Track feeders - I prefer to not solder the rail joiners to allow for expansion and contraction of the layout. And since we don't want to rely on "contact pressure" for our electrical continuity, every piece of track needs to be fed with wires from under the layout.

Paint - For realism, the rail sides need to be painted a brown/black/gray/rust color. This can be done with a brush and water based craft paint. It may take two coats. It wouldn't hurt to wipe the rail down with alcohol first, to remove any oils. Oh... paint the rails after the track is glued down permanently.

Ties - Go look at some real tracks, and notice the tie color. Brand new ties are creosote black, older ties will weather to a gray/silvery color. Try to match what you see by painting each and every tie using a variety of shades. Now, don't get too outrageous, the ties need to blend in, not stick out like sore thumbs.
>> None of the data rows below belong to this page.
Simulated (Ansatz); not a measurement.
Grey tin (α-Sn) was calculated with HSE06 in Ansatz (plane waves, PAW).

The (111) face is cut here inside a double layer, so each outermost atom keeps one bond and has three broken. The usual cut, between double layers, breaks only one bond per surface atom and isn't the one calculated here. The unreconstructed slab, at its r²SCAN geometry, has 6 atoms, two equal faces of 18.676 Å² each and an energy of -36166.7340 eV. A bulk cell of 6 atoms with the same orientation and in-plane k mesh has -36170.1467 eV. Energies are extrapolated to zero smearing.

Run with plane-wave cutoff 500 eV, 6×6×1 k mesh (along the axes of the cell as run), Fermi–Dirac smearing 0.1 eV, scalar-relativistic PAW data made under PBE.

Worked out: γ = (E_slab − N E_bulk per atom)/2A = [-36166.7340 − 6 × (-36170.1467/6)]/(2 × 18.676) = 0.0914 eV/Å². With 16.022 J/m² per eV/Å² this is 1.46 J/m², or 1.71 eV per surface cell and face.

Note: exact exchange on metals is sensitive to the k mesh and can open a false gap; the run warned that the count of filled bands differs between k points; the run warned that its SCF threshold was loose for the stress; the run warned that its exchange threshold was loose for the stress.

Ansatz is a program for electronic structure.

Tie spacing - Flex track comes with exactly spaced ties. This is okay for an immaculate mainline. But to get a more rustic look, you can turn the flex track over, cut out a few ties, maybe one every 6 inches. Then cut out many of the little plastic pieces that connect the rest of the ties together, and then move them around a bit so the spacing is not so uniform. This can also be used to differentiate mainlines from sidings. Mainline has more ties and evenly spaced. Older sidings with little to no maintenance will have less ties and non-uniform spacing. Again, don't get too crazy, you are only seeking a little less uniformity.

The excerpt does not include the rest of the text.